Reaching the shore of Phillips Reservoir in Oregon requires a long and dusty downhill walk these days.
Almost as long as it's ever been, in fact.
But nothing like as long as it will take to refill this largest reservoir that's wholly within Baker County, said Jeff Colton, manager of the Baker Valley Irrigation District.
After four years of drought, it probably will take two winters with deeper than average mountain snowpacks to replenish Phillips, which gathers the waters of the Powder River and several minor tributaries.
Water from the reservoir irrigates more than 30,000 acres of crops, mainly in Baker Valley.
"I'm hoping we'll start pulling out of this cycle," Colton said. "I'm ready for it."
That cycle has depleted the reservoir, which is about 17 miles southwest of Baker City, to its lowest level since 2001, and to its third-lowest volume since Mason Dam was built in the late 1960s.
As of Wednesday morning the reservoir was holding about 2,780 acre-feet of water.
That's about 4 percent of its capacity of 73,500 acre-feet.
The reservoir has been lower in the last week of September just twice — in 2001, when the volume was 2,665 acre-feet on this date, and in 1988, when it was 1,318 acre-feet.

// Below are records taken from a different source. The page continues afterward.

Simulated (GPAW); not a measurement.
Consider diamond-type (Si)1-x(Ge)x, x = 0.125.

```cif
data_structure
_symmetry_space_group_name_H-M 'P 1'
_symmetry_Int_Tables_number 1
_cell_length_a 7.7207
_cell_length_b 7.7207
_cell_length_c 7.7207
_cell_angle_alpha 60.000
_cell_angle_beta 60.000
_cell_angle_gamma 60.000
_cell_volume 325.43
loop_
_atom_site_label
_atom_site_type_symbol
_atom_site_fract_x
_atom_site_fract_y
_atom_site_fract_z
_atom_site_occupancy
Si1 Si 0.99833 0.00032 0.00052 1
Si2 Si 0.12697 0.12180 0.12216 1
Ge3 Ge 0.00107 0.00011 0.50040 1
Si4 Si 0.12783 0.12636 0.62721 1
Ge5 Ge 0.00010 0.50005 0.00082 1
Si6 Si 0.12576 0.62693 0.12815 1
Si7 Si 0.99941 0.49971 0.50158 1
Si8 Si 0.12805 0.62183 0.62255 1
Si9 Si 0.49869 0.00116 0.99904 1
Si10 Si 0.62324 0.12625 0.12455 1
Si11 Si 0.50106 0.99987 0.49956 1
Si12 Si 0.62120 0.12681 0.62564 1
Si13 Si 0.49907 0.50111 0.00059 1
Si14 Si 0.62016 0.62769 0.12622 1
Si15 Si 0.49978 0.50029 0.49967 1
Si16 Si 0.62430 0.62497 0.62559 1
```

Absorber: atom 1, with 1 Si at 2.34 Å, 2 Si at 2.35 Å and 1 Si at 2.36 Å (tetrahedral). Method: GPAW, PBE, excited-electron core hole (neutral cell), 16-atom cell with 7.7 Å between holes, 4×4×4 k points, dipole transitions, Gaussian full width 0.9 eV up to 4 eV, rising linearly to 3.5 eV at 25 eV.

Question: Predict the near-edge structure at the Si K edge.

Mark Ward, who with his brother, Craig, raises potatoes, wheat, alfalfa and peppermint on their family's farm in Baker Valley, said the current drought is the worst he's seen since he graduated from college in 1979.
"Maybe a single year was worse, but this is prolonged," Ward said.
With the reservoir failing to reach even half full this spring, the irrigation district was able to dole out much less water than is available during a year when Phillips refills — 1.25 acre-feet of water per acre of land, as compared with 3.5 acre-feet.
Ward said the water shortage forced his family to leave about 15 percent of its acreage fallow.
Nor was the scarcity of water from Phillips Reservoir the only challenge this year.
Rainfall, too, was scanty during the growing season.
Rain totals have been below average every month this year except July.
Even if precipitation during October, November and December is average, 2016 will be the second-driest year on record at the airport, where statistics date to 1943.
Only 2002, when precipitation totaled 5.63 inches, would be drier.
The annual average at the airport is 10.15 inches.
Barring an abnormally soggy autumn, 2016 will be the fourth year in the past five that's drier than usual.
And although the amount of water in Phillips Reservoir is influenced more by the snowpack in the Elkhorn Mountains than by rainfall in Baker Valley, there is a correlation.